Geraniums.--If any remain after the flower-garden masses are furnished,
they should be potted and treated with every attention as to watering,
&c. When they have made fresh roots, and begin to grow freely, to be
stopped, to make bushy plants. Calceolarias, Fuchsias, Petunias,
Verbenas, &c., treated in a similar manner, will be useful as a
reserve to succeed the greenhouse plants that are now in bloom, and to
fill up vacancies as they occur in the beds and borders.
Heaths and New Holland Plants.--Many being now in full growth will
require an abundance of water, more especially in bright weather. Many
fine specimens are frequently lost through imperfect watering; for
if the ball is once allowed to get thoroughly dry, all endeavours to
restore the plant to health and vigour are generally unsuccessful.
STOVE AND ORCHID-HOUSE.
Ornamental stove plants--such as Brugmansias, Centradenias,
Clerodendrons, Eranthemums, Euphorbias, Geissomerias, Gesneras,
Justicias, Poinsettias, &c., to be supplied with clear liquid manure,
and to have their rambling shoots stopped. Many of the free-growing
plants will require shifting occasionally. The great object should be
to get rapid growth when light abounds, and thus to secure luxuriant
foliage at the right season, when there will be more time for the wood
to be properly matured for winter. The syringings to be given early in
the afternoon, that the plants may get dry before night.
Achimenes.--When grown in large seed-pans they produce a fine effect.
Cherries.--Give more air, and keep a drier atmosphere when the fruit is
ripening. Give plenty of water to the trees now swelling their fruit.
Syringe frequently, and keep the foliage and fruit free from insects.
Chrysanthemums.--Pot off as soon as rooted. If not already struck, the
cuttings should be put in at once.
Cucumbers.--Stop them, and water freely. All that are intended for
ridges, if hardened off, should now be planted out. See that the ball of
earth is well soaked with water before planting.

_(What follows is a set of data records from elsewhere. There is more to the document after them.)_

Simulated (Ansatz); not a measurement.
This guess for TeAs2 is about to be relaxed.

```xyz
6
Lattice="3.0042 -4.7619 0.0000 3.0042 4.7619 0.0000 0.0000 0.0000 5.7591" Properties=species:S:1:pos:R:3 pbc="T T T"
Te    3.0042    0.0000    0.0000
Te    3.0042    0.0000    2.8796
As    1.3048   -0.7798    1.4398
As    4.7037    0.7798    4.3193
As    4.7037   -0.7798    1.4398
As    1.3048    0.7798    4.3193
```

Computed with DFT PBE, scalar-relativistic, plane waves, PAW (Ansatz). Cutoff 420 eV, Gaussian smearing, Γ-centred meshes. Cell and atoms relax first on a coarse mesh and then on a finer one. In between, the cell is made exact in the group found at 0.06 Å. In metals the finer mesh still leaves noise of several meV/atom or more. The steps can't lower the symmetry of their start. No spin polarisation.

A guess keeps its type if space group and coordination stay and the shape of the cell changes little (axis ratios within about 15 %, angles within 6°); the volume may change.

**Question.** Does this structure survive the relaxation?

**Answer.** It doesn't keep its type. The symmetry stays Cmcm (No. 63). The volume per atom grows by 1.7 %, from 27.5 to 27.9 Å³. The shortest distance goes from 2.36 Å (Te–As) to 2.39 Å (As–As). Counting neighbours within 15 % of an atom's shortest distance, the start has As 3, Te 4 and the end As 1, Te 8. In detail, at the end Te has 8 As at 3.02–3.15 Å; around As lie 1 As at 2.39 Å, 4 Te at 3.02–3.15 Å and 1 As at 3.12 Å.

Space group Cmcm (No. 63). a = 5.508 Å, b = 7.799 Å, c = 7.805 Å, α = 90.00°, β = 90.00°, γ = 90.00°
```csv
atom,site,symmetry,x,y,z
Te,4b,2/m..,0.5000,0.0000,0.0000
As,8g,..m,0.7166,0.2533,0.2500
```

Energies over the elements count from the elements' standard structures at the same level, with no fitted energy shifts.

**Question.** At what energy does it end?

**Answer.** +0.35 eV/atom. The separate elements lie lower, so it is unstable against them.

Figs.--Give them plenty of air during the day in fine weather, with
abundance of water. Use the syringe freely, except when fruit is
Peaches.--Although a dry atmosphere is necessary to give flavour to the
ripening fruit, it is not advisable to withhold water altogether from
the roots while the trees are making their growth. Water the inside
borders in the morning in clear weather, so that any vapour that arises
may pass off during the day. The outside borders, if dry, should also
be watered as far as the roots extend, and then mulched, to prevent
evaporation during hot, dry weather. If the early-forced trees have
naked branches, some of the earliest-made wood may be taken from the
trees, and buds inserted from it in the barren parts. Buds inserted
now may start into growth in July, and be stopped when about six inches
long, to get the wood well ripened.
Pines.--A bottom heat from 80 deg. to 85 deg. must be kept up to the
plants intended for fruiting in the autumn. It is advisable, where
practicable, to allow the stools from which fruit has been cut to remain
in the house for some time; to supply them liberally with water, and
occasionally with liquid manure; to encourage the growth of the suckers.
Vines.--In the houses where Grapes are ripening, the temperature may be
allowed to rise to 90 deg., with sun heat, and to decline to 60 deg. at
night. In the succession-houses thin the bunches, and do not be covetous
to over-crop the Vines, as it is the cause of many bad effects. Stop
laterals, and use the syringe freely in the afternoons.